A new app backed by Twitter co-founder Jack Dorsey is bringing back a slice of Vine. DiVine launches with more than 100,000 restored six-second loops from the original platform’s archive. The app arrives as social platforms fill with AI-generated content, and its creators say it will stop suspected AI videos from ever going live.
DiVine was built using an older backup of Vine clips saved before the platform shut down in 2016. Users can browse the restored archive, create profiles, and upload new Vine-style posts. The app verifies that new uploads were recorded by a real person using smartphone-based checks.
The project was funded by Dorsey’s nonprofit and Other Stuff, which launched in May 2025 to support experimental open source projects.
According to TechCrunch, DiVine flags and prevents AI-generated content by using technology from the Guardian Project, which helps confirm videos were actually recorded on a phone. Any upload that appears synthetic or fails these checks will not be published. The team says this system is intended to keep the experience focused on real recordings.
To build the app, early Twitter employee Evan Henshaw Plath reconstructed a large portion of Vine’s archive. A group called The Archive Team originally saved Vine’s videos as 40 to 50 GB binary files, which required custom scripts to decode and rebuild. This process restored user profiles, view counts, and a subset of comments from the original platform.

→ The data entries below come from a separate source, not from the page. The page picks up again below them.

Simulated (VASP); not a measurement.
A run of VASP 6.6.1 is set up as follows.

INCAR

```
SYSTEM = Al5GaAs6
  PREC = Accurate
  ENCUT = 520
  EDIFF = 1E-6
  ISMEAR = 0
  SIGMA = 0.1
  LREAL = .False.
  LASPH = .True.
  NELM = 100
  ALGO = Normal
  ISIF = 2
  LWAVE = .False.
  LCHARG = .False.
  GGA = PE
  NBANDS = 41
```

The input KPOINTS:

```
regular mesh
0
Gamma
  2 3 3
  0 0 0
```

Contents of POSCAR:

DiVine currently includes around 150,000 to 200,000 videos from about 60,000 creators. Many niche uploads, including millions of K-pop-focused clips, were never archived and do not appear in the app. Creators can request takedowns or verify ownership of their old accounts to regain access and post new videos.
“I wasn’t able to get all of them out, but I was able to get a lot out and basically reconstruct these Vines and these Vine users, and give each person a new user [profile] on this open network,” he said.